• using InterlockedCompareExchange64(x,0,0) as an atomic load seems optimized away
That seems strange. I would consider that a bug. Maybe you can provide an example (as simplified as possible) that demonstrates this to happen?
- Also then at which level of optimization (and using {$Optimize no...} => which part of the optimizer)?.
- Does it happen with all versions of FPC 3.2.2 / 3.2.3 or 3.2.4RC / 3.3.1?
3.2.2 has some bugs in the optimizer.
3.3.1 depends on the exact commit....
3.2.3/3.2.4 do currently not have any that I know
Well, they all have an issues when doing inline with methods that themself contain inlined code....

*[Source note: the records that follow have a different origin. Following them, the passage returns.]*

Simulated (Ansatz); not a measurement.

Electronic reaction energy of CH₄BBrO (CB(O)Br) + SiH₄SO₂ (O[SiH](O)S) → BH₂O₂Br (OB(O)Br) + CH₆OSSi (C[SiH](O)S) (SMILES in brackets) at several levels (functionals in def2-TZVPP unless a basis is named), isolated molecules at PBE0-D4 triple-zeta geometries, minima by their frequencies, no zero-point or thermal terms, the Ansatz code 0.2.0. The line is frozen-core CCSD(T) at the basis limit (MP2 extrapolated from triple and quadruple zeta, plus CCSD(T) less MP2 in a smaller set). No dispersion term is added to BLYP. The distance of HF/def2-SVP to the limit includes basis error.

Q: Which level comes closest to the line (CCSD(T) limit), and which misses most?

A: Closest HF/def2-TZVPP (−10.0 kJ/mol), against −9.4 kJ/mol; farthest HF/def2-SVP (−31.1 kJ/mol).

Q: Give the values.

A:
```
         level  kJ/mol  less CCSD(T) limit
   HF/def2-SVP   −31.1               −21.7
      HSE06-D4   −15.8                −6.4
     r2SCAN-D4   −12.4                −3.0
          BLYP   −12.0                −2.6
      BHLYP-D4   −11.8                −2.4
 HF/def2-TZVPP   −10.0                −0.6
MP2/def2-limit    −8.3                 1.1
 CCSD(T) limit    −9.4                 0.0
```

I do have some code, that uses Interlocked, and Read/WriteBarrier. And I tested it with all sort of optimizations, and afaik it works very well (at least the part related to the interlocked/barrier).
And afaik lots of others are using it, and haven't complained (in a way that would relate to this). That code happens to be in FpDebug, so afaik really lots of people use it. (and it switches off the peephole opt in 3.2.2 for some parts of the code, due to a 3.2.2 bug, but that wasn't affecting the thread parts actually).
At least i386/x86.
About volatile / not using registers.
Afaik (but not documented) taking a pointer to a variable prevents it from being moved to a register. (because the compiler wont know when it may get changed).
And then, if that is correct, globals shouldn't go to registers either.
I don't know, if anything except local vars go into registers at all... But again, not documented, not long term safe.
Did I miss it, or did you not specify your CPU type?